Editor’s Note: Nasim Fekrat started the Afghan Lord blog in 2004 in Afghanistan, where he grew up. He is now a student at Dickinson College in the U.S. state of Pennsylvania. The opinions expressed in this guest blog are solely those of Nasim Fekrat.
This year, the Nowruz festival holds even more significance and importance in the lives of Afghans since the United Nation’s General Assembly recognized March 21 as International Day of Nowruz.
Nowruz, banned under Taliban rule, begins on the day of the vernal equinox (the first day of spring) and marks the beginning of the new year. Every year, three days before Nowruz, tens of thousands of people travel to the northern Afghanistan city of Mazar-e Sharif to watch the elaborate ceremony.
Nowruz is celebrated for two weeks throughout Afghanistan. People wear new clothes, refurbish their house, paint the buildings and henna their hands. Young girls go with their mothers to holy shrines and pray to have a good future, a good life and a good husband and be fortunate while the boys have an eye on their parents to decide who is fair and suitable for him.
One of most famous of Nowruz traditions among Afghans is to forget and forgive mistakes of one another and start the New Year with new hopes and new goals. During the first three days of the year, families and relatives meet and visit each other’s houses. These are parts of Afghan traditions that date back centuries.
Jashni Dehqan, which literally means the festival of farmers, is also celebrated in the first day of year, in which the farmers walk in the cities as a sign of encouragement for the agricultural productions. For the last few years, President Hamid Karzai always participated in the festival of farmers and encouraged the farmers in agricultural productions and environmental green movement. This activity is being performed in Kabul and other major cities, in which the mayor and other high governmental personalities participate.
One of the most significant symbolic traditions of Nowruz in Afghanistan is Haft Mewa, or “Seven Fruits.” (Haft Sin, or seven “S,” is a similar tradition common in Iran.) The “seven fruits” table starts with seven dried fruits: raisins, senjed (the dried fruit of the oleaster tree), pistachios, hazelnuts, prunes (dry fruit of apricot), walnuts and either almond or another species of plum fruit. Haft Mewa is like a fruit salad, served in the fruits’ syrup.

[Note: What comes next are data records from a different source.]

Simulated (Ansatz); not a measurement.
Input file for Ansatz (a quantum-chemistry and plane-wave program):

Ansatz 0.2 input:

Haft Mewa and Haft Sin’s philosophy is almost the same. The seven items symbolically correspond to seven creations and holy immortals called Amesha Sepanta (meaning “bounteous immortal” in the Avestan language) protecting them. The seven elements of life - namely fire, earth, water, air, plants, animals and human - are represented.
Some Afghans have never forgotten the bitter period of their life during the Taliban regime when they were banned or excluded from the traditions. Celebrating Nowruz always involves music and various entertainments that from the Taliban point of view, were forbidden. Another reason that the Taliban banned Nowruz was that women have a significant role in the Nowruz ceremony. In the time of Taliban, women were not allowed to participate in any ceremonies that music played and dancing was involved.
Traditionally, Afghan women celebrate Nowruz with Samanak: it is made of wheat germ and is a special Afghan female tradition. They cook it from late in the evening until daylight. During this cooking time, the women gather around and sing Nowruzi songs, accompanied with special drums and dancing. No men are allowed to take part in this ceremony.
According to BBC report, the director of the Nowruz festival in Mazar-e Sharif said that this year an estimated 120,000 people throughout the country are traveling to Mazar-e Sharif. The ceremony always taken place in the Shrine of Hazrat Ali, also known as the Blue Mosque.
One part of the Afghan New Year is a speech by President Karzai, outlining the events of the past year and his programs for the new year. After the official speech, the president calls upon the special security guard to start the New Year celebration with three shots of a cannon. Following the three shots, a huge flag is raised from the ground. People watch the movement carefully - if it rises hard and slowly, a bad year is predicted but if the flag is risen gently, the new year is predicted a fortunate and happiness year.
When the day’s ceremony ended, the night’s ceremonies arrive, full of music and concerts. Every year, top singers are invited by the government to travel from Europe and America to northern Afghanistan and sing for the new year celebration. Not only Afghan singers are invited but groups of musicians and singers from Pakistan, India, Iran, Turkey, Tajikistan and Uzbekistan are included to participate and demonstrate their culture alongside Afghan artists. After the official ceremony, people head to a huge field for a game of buzkashi, an ancient traditional sport where riders on horses compete over a goat or calf carcass.
This year, all Afghans are hoping to start a good year with changes and improvement in security issues. Some refer to the Marjah operation as a successful example of fighting against the Taliban insurgency and wish that the Taliban will be wiped out in the southern region. Afghans are excited that from now on, Nowruz will be recognized by the United Nations as it becomes part of the world’s many heritages.